New Jersey Supreme Court

Decided: October 23, 1962.


On order to show cause why respondent should not be disciplined.

For disbarment -- Chief Justice Weintraub, and Justices Jacobs, Francis, Proctor, Schettino and Haneman. Opposed -- None.

Per Curiam

[38 NJ Page 356]

Numerous instances of improper conduct by respondent in financial matters came to the attention of the Union County Ethics Committee through direct complaints of clients and from other sources. Although the individual amounts involved were relatively small, a continual course of unethical and irresponsible activity prima facie appeared. On its own motion the Committee formulated the various matters into eight charges, which were served on respondent along with a notice of hearing. He filed no answer, but addressed a communication to this court indicating a desire to resign as a member of the bar. We directed the Committee to proceed with the hearing and report to us and respondent was so advised. He neither appeared thereat personally or by counsel nor requested any continuance or the opportunity to interpose a defense.

As a result of the evidence received at the hearing, the Committee filed a presentment finding four of the charges adequately proved. Two involved misappropriation of clients' funds received in settlement of small personal injury claims. In both instances he secured their endorsements to the payment checks, took his fees from the proceeds and converted the balance. In one case he thereafter gave a bad check on a personal bank account for the amount due the client, which was not made good until complaint was made to the Committee. In the other, the client had received nothing at the date of the hearing although many months had elapsed.

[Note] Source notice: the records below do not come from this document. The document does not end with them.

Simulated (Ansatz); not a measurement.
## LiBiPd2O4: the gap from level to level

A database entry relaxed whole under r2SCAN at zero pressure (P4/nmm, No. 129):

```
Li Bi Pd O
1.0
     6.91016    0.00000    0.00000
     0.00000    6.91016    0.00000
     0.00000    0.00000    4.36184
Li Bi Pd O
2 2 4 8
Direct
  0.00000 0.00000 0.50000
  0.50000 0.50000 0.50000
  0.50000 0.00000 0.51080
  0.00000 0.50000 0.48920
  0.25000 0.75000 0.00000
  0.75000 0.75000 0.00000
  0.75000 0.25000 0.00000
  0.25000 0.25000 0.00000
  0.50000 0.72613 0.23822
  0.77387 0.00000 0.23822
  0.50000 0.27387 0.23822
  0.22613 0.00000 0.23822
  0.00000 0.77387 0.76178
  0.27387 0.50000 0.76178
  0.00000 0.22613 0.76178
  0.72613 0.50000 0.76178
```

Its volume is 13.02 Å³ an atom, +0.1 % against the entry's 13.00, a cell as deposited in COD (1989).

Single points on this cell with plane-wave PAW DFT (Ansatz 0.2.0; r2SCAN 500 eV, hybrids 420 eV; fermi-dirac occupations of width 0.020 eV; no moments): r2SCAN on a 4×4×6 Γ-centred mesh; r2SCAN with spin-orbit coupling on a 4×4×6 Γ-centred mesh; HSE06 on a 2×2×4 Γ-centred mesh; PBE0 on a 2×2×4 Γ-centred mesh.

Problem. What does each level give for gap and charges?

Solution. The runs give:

The other charges upon which guilt was found related to the uttering of bad checks on personal bank accounts. One of these is of particular importance. In January 1961 he opened such an account with a deposit of two checks, one for $10 and the other for $125. The latter was drawn to his order by a third person on a non-existent account in another institution and was quickly returned. During the next two months, without making any further deposit, he issued over 40 worthless checks on the account, aggregating over $2000.

[38 NJ Page 357]

Included was the bad check to the client previously referred to as well as checks to other clients with respect to which no specific charges were made by the Committee and checks in personal matters.

Upon consideration of the presentment, we suspended the respondent from practice forthwith, since he had not answered or defended before the Committee, and issued an order to show cause why he should not be disbarred or otherwise disciplined. At his appearance before us on the return day, May 22, 1962, he claimed to have a defense to the charges but was unable to offer any credible explanation of why he had not presented it before the Committee. We allowed him a two-week period to file a full affidavit with us setting forth the details of his defense as to each matter in order that we might determine whether the Committee should be directed to reopen the hearing. No affidavit was filed within the time allowed and we thereupon issued a second order to show cause returnable on the resumption of court sessions after the summer recess, the suspension being continued in the interim. On that occasion he presented his affidavit, which we have carefully examined in the light of the transcript of the proofs before the Committee. In essence, the charges upon which guilt was found are admitted and mitigation is offered on the basis that moneys due clients have been remitted and substantially all the worthless checks have been made good.

Under all the circumstances the showing thus made is clearly insufficient to warrant a reopening of the Committee hearing or a discharge of the order to show cause. A pattern of unethical and irresponsible behavior in financial matters is convincingly established which, along with respondent's attitude toward the proceedings, demonstrates that he is unworthy to be allowed to continue as a member of the bar. See In re Pennica, 36 N.J. 401, 434 (1962); cf. In re Banner, 35 N.J. 562 (1961); In re Clarkin, 35 N.J. 197 (1961). It matters not that his derelictions in large part related to personal finances rather than to attorney-client

[38 NJ Page 358]

transactions. See In re Carlsen, 17 N.J. 338 (1955); In re Genser, 15 N.J. 600 (1954); cf. In re Howell, 10 N.J. 139 (1952).

The respondent's name will be stricken from the rolls.